Form S-8

As filed with the Securities and Exchange Commission on June 11, 2010

Registration No. 333-            

 

 

 

UNITED STATES

SECURITIES AND EXCHANGE COMMISSION

Washington, D.C. 20549

 

 

FORM S-8

REGISTRATION STATEMENT

UNDER

THE SECURITIES ACT OF 1933

 

 

CLEAR CHANNEL OUTDOOR HOLDINGS, INC.

(Exact name of registrant as specified in its charter)

 

 

 

Delaware   86-0812139

(State or other jurisdiction of

incorporation or organization)

 

(I.R.S Employer

Identification No.)

 

200 East Basse Road

San Antonio, TX

  78209
(Address of Principal Executive Offices)   (Zip Code)

Clear Channel Communications, Inc. 401(k) Savings Plan, as amended and restated

(Full title of the plan)

 

 

Mark P. Mays

Chief Executive Officer

Clear Channel Outdoor Holdings, Inc.

200 East Basse Road

San Antonio, TX 78209

Telephone: (210) 832-3700

 

 

Copies to:

Daryl L. Lansdale, Jr.

Fulbright & Jaworski L.L.P.

300 Convent Street, Suite 2200

San Antonio, TX 78205

Telephone: (210) 270-9367

(Name, address, and telephone number, including area code, of agent for service)

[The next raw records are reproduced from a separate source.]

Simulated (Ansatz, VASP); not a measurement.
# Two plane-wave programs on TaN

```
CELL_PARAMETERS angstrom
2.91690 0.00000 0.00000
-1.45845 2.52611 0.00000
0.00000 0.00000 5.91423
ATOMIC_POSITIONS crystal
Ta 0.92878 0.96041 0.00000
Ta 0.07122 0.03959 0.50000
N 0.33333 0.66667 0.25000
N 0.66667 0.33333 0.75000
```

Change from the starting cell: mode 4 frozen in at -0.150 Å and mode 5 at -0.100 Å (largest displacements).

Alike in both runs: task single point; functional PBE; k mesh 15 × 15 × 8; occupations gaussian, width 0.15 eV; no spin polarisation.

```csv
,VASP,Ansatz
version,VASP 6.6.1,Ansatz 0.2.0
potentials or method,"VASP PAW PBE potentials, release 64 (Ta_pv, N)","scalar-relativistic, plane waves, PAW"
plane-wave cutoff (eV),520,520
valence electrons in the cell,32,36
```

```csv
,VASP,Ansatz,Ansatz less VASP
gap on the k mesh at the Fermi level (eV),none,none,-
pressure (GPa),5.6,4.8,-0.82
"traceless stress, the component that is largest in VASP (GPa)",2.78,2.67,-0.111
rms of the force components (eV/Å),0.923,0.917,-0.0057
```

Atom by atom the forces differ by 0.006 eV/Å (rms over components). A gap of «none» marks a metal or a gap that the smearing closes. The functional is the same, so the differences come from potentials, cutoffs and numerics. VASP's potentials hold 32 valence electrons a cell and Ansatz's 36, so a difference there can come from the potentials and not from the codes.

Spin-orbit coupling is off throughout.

Indicate by check mark whether the registrant is a large accelerated filer, an accelerated filer, a non-accelerated filer, or a smaller reporting company. See the definitions of “large accelerated filer,” “accelerated filer,” and “smaller reporting company” in Rule 12b-2 of the Exchange Act.

 

Large accelerated filer   ¨    Accelerated filer   x
Non-accelerated filer   ¨  (Do not check if a smaller reporting company)    Smaller reporting company   ¨

 

 

CALCULATION OF REGISTRATION FEE

 

 

Title of securities

to be registered (1)

 

Amount

to be

registered (2)

 

Proposed maximum
offering price

per share (3)

 

Proposed maximum
aggregate

offering price (3)

  Amount of
registration fee (3)

Class A Common Stock, $0.01 par value per share

  750,000 shares   $8.83   $6,622,500   $472.18
 
 

 

(1) In addition, pursuant to Rule 416(c) under the Securities Act of 1933, as amended (the “Securities Act”), this Registration Statement also covers an indeterminate amount of interests to be offered or sold pursuant to the Clear Channel Communications, Inc. 401(k) Savings Plan, as amended and restated, described herein. This Registration Statement also covers the related interests in the trust created pursuant to the Plan.
(2) Estimated maximum aggregate number of shares of Clear Channel Outdoor Holdings, Inc.’s (the “Company”) Class A common stock purchasable with employee and employer contributions under the Plan. If, as a result of stock splits, stock dividends or similar transactions, the number of securities purported to be registered by this Registration Statement changes, the provisions of Rule 416 under the Securities Act shall apply to this Registration Statement, and this Registration Statement shall be deemed to cover the additional securities resulting from the split of, or the dividend on, the securities covered by this Registration Statement.
(3) Estimated pursuant to Rules 457(h) and 457(c) under the Securities Act, solely for the purpose of computing the registration fee, based on the average of the high and low prices of the Company’s Class A common stock on the New York Stock Exchange on June 8, 2010.

 

 

 


EXPLANATORY NOTE

This Registration Statement on Form S-8 (this “Registration Statement”) is filed by Clear Channel Outdoor Holdings, Inc., a Delaware corporation (the “Company”), to register 750,000 additional shares of the Company’s Class A common stock, par value of $0.01 per share (the “Class A Common Stock”), issuable under the Clear Channel Communications, Inc. 401(k) Savings Plan, as amended and restated (the “Plan”). The Company’s registration statement on Form S-8 filed with the Securities and Exchange Commission (the “Commission”) on April 3, 2006 (File No. 333-132950) registering 300,000 shares of the Class A Common Stock issuable under the Plan is incorporated herein by reference, except to the extent that the items in this Registration Statement update such information contained therein. This Registration Statement is filed pursuant to General Instruction E to Form S-8.

PART I

INFORMATION REQUIRED IN THE SECTION 10(a) PROSPECTUS

The documents containing the information specified in Item 1 and Item 2 of Part I of Form S-8 are omitted from this filing in accordance with the introductory note to Part I of Form S-8. The documents containing the information specified in Part I will be sent or given to employees as specified by Rule 428(b)(1) of the Securities Act of 1933, as amended (the “Securities Act”). These documents and the documents incorporated by reference in this Registration Statement pursuant to Item 3 of Part II of this Registration Statement, taken together, constitute a prospectus that meets the requirements of Section 10(a) of the Securities Act.

PART II

INFORMATION REQUIRED IN THE REGISTRATION STATEMENT

 

ITEM 3. Incorporation of Documents by Reference.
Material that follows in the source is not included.